Brexit added an average of £210 to household food bills over two years to the end of 2021, costing consumers a total of £5.8 billion, a new report has found.

Furthermore, according to the report, food prices have increased by 6%, and lower-income household have been most affected by this increased cost the most.

Households in the lowest decile experienced an increase in the cost of living 52% higher than households in the top decile.

The report, which was published today (Thursday, December 1), presents research by the Centre for Economic Performance (CEP) at the London School of Economics into the affect of non-tariff barriers (NTBs) on consumer prices and welfare.
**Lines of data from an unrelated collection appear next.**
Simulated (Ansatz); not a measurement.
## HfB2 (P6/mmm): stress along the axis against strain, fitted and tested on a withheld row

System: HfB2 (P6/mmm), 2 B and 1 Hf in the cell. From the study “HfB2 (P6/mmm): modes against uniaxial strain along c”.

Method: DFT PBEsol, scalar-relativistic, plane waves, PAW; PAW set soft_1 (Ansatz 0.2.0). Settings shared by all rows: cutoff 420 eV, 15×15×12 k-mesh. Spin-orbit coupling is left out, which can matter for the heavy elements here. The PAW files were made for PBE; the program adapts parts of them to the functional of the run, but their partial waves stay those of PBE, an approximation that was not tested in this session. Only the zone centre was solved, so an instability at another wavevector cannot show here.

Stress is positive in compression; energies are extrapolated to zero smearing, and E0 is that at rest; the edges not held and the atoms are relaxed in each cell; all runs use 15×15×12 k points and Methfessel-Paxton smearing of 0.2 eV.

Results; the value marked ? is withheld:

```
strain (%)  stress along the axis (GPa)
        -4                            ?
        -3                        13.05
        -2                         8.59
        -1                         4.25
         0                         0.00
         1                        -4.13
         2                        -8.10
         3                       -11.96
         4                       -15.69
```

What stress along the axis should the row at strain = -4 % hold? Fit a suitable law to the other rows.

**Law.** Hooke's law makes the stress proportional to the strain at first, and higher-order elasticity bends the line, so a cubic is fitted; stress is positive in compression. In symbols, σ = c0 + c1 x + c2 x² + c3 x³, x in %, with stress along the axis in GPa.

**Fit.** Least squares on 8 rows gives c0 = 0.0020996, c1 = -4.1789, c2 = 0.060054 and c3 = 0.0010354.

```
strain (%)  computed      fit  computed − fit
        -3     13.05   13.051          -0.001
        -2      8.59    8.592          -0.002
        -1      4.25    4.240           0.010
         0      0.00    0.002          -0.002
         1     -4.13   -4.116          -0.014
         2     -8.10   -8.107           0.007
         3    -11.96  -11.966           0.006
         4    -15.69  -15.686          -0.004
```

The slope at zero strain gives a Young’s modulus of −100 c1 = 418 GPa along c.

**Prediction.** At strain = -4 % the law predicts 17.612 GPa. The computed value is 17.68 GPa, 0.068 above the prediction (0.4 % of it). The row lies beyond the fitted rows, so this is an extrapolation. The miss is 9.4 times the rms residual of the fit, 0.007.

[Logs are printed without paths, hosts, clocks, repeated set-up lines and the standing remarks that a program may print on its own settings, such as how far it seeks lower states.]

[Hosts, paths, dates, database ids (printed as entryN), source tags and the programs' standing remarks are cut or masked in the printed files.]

NTBs, which the authors – Jan David Bakker, Nikhil Datta, Richard Davies and Josh De Lyon – of Non-tariff barriers and consumer prices: Evidence from Brexit have called the “main policy barrier to trade” have risen due to EU-UK trade now being subject to customs and a regulatory border.

They found that this rise in NTBs affected price, but that the rise in prices was primarily driven by products with high NTBs; there was so significant rise in prices for products with low NTBs.

Richard Davies, an associate of CEP’s growth programme and a professor at Bristol University and study co-author, said: “The UK inflation rate rose above 11% in 2022, the highest rate in 40 years.

“Many factors, affecting both supply and demand for goods and services, are involved. One factor in this high inflation has been the rise in non-tariff barriers for trade with the EU.

“In leaving the EU, the UK swapped a deep trade relationship with few impediments to trade for one where a wide range of checks, forms and steps are required before goods can cross the border.

“Firms faced higher costs and passed most of these onto consumers. Over the two years to the end of 2021, Brexit increased food prices by around 6% overall.”

The changes have benefitted domestic producers of food, who now have less competition from European imports, the authors added.

However, these gains to domestic firms are outstripped by the loss to domestic consumers by more than £1 billion; and, unlike regular tariffs, NTBs do not generate any revenue for the government either.

The report concluded that NTBs are an important impediment to trade and should be a “first-order concern, at least on par with tariffs”, for policy makers “interested in low consumer prices”.